Note: Blue line - Unemployment Rate; Red line — 3.6%

Source: St Louis Fed (FRED)

And yet, one can be sceptical about using the labour market to justify a robust state of an economy because the unemployment rate is a lagging economic indicator. In other words, people lose their jobs after the economy is already in decline.

The weekly jobless claims remained close to the highest levels since November, despite falling slightly week on week. Unemployment insurance applications have increased over the past few months due to increased job cuts and hiring freezes in various sectors. 

In June, the Financial Times reported that Robinhood, Peloton and Netflix announced lay-offs, while Meta, Uber, Lyft and Snap decided to slow hiring. The crypto-exchange Coinbase announced in June that it intends to lay off a fifth of its workers. In July, Goldman Sachs indicated intentions to slow down hiring and paused finding replacements for some staff that left the company. Shopify announced last Tuesday that it would cut 10% of its workforce - around 1,000 people. The next day, Ford also announced intentions to cut jobs, with the company's CEO saying, "[the] company has too many people".

Although these announcements could stem from the period of excessive workforce expansion and some recruiters staying calm, they do induce some bad feelings about the economy.

Let's leave unemployment for now because other indicators and statistics can give us cues about an economy's strength. The Bureau of Economic Analysis report also showed a slowdown in personal spending (1% growth in Q2 vs 1.8% growth in Q1), "declines in business investment, government outlays and housing."

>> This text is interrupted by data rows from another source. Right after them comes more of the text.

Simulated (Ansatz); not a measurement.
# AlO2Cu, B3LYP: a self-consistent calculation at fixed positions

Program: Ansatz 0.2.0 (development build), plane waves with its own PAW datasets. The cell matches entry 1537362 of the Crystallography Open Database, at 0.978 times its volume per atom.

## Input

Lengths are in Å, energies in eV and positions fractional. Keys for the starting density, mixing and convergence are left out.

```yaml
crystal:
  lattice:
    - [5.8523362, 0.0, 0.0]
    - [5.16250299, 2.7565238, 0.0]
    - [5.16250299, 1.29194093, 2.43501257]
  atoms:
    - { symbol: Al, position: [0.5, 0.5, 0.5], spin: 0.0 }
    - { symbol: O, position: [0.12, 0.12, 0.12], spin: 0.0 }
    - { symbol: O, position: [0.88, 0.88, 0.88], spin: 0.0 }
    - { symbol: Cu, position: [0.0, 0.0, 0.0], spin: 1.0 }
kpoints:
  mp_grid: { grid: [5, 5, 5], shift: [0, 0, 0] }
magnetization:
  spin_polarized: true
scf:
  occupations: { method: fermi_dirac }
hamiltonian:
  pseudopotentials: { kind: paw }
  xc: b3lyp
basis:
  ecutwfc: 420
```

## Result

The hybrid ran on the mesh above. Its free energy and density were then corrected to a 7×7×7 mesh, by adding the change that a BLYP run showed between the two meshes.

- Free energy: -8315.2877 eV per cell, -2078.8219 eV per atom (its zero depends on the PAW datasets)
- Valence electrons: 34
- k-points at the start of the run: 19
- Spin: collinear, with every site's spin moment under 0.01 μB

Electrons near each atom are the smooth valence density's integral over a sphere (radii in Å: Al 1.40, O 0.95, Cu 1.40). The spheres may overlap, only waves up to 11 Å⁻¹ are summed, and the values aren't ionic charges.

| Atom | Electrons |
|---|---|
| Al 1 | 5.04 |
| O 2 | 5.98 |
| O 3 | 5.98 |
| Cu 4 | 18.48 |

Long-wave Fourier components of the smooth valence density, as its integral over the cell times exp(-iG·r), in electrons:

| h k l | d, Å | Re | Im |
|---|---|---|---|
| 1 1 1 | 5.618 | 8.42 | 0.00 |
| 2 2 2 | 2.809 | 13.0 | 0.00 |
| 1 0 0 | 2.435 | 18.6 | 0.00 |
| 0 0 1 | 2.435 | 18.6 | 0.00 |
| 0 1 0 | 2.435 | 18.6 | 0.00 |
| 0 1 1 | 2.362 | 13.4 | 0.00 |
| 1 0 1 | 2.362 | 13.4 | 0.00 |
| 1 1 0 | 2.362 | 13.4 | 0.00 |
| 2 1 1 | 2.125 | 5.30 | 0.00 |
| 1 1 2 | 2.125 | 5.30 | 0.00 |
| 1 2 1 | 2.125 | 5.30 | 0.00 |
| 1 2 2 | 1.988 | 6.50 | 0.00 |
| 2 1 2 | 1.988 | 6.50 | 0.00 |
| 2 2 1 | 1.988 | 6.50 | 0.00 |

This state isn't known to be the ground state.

Household spendings are crucial for the US economy because it makes up around 68% of the country's GDP. The Conference Board statistics showed that consumer confidence dropped in July to the lowest level since February 2021 amid persistently rising inflation. Inflation concerns could force people to reduce their spending on non-essential purchases. Last week, Walmart issued a profit warning due to the deteriorating US retail environment that is impacted by the high inflation rate. Walmart is the US's (and the world’s) largest retailer and hence can be viewed as a good proxy for the state of the US economy.

What is the bottom line here? We will know whether the US economy has slipped into a recession in a few months as the GDP data is revised after the initial release. And yet, we should not take the Bureau of Economic Analysis data lightly. 

The US is intertwined with the rest of the world through global trade and dollar dominance. Any economic weakness usually has a cascading effect on its trading partners. The US is the second largest importer in the world, behind China. In contrast to China's focus on manufacturing and commodity imports, most US imports are consumer-related goods.

As Ancel Lindner put in last week's Fed Watch episode,  the negative impact on US consumers will hurt consumer goods producers in China before rolling further downhill affecting producers of manufacturing machinery in Europe.

As the saying goes:

"When the US sneezes, the world catches a cold." 

We can already see a weakening macroeconomic environment in Europe, where consumer confidence has plummeted amid the energy crisis, which spurred recession fears. Besides, the UK could have already entered a recession, according to the ex-Bank of England policy maker.

Perhaps we won't get a definitive answer on whether the US and global economies are in a recession for another two or three months. Yet I think it's safe to say that these economies no longer look as healthy as they did before.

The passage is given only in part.